Hi all,
I'm having problems logging in.
Initial login takes an age (~1 minute). Sudo in a terminal takes also take an age, but if I log out and log back in again, I get an immediate login.
I think I've had a problem like this before where I had set up something wrong, so that the thing that was handling the login was trying to connect to a non-existant windows server to verify the login, waiting for a time-out, then handling the login itself. On subsequent logins, it's like it knows it's timed out, and doesn't bother trying.
This is on my server, and it should be responsible for it's own log-ins. It's running dnsmasq, and is a samba server. I've set samba so that it says it is the authoritative nameserver. Any idea what's going wrong, or what I can look at to work out what's going wrong. There's nothing obvious to me in the log file viewer, or Dmesg. Any other log files to look at or config files to tweak? Any way to view what the login process is doing??
Ubuntu server 10.04.4 LTS
Any help gratefully received.
Steve
All login attempts or ssh login attempts (local or otherwise) ?
You didn't accidentally install the winbind stuff did you when you were installing Samba ? That may have messed with PAM so it is now looking for a Domain that doesn't exist or something ?
Otherwise another common reason for slow ssh logins is if sshd is failing to resolve reverse dns queries.
if 'UseDNS no' in your sshd config speeds things up then this is the problem. Although the cause is that your DNS setup is broken.
On 18/03/12 18:50, Wayne Stallwood wrote:
All login attempts or ssh login attempts (local or otherwise) ?
All logins
You didn't accidentally install the winbind stuff did you when you were installing Samba ? That may have messed with PAM so it is now looking for a Domain that doesn't exist or something ?
Aha! Winbind was installed. Winbind is no-longer installed, and normal speed logins have returned.

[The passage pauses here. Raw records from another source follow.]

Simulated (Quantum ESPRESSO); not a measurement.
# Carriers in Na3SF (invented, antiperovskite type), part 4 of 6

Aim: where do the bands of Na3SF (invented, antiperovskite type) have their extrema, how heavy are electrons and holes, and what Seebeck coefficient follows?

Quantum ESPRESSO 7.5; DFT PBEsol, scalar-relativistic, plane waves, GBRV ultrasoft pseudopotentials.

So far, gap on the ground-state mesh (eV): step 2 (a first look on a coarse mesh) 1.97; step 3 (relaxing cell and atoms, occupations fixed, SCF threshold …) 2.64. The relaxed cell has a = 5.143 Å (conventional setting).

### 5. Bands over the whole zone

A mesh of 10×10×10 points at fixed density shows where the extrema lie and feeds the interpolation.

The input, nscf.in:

Is winbind necessary for Windows machines to connect to this server via SMB as this machine is also a samba server, or does winbind just allow *nix machines to join a windows domain? I've tried googling but it's not immediately obvious to me, pro'lly because I'm knackered!
Thanks for the help :-)
Steve
On 19/03/12 00:40, steve-ALUG@hst.me.uk wrote:
Is winbind necessary for Windows machines to connect to this server via SMB as this machine is also a samba server, or does winbind just allow *nix machines to join a windows domain? I've tried googling but it's not immediately obvious to me, pro'lly because I'm knackered!
Thanks for the help :-)
No you only need it if you are going to authenticate Domain Users on your *nix machine (so for example if the *nix machine is going to be a file server in a Windows Domain)
On 22/03/12 21:38, Wayne Stallwood wrote:
On 19/03/12 00:40, steve-ALUG@hst.me.uk wrote:
[Winbind?]
No you only need it if you are going to authenticate Domain Users on your *nix machine (so for example if the *nix machine is going to be a file server in a Windows Domain)
Ah, well it is going to be a file server in a Windows domain, but the only server, and it controls the domain via Samba.
So I've uninstalled Winbind. My login problems went. My Windows machines can still connect and authenticate to the server.
All's good.
Ta Very Much! Steve
On 24/03/12 23:07, steve-ALUG@hst.me.uk wrote:
On 22/03/12 21:38, Wayne Stallwood wrote:
On 19/03/12 00:40, steve-ALUG@hst.me.uk wrote:
[Winbind?]
No you only need it if you are going to authenticate Domain Users on your *nix machine (so for example if the *nix machine is going to be a file server in a Windows Domain)
Ah, well it is going to be a file server in a Windows domain, but the only server, and it controls the domain via Samba.
So I've uninstalled Winbind. My login problems went. My Windows machines can still connect and authenticate to the server.
Ahh the only problem with that might be I am not sure if winbind is involved if Samba is providing the domain authentication services and Windows users want to change their domain password.
It's been a while since I did this but I am sure winbindd plays some part in that.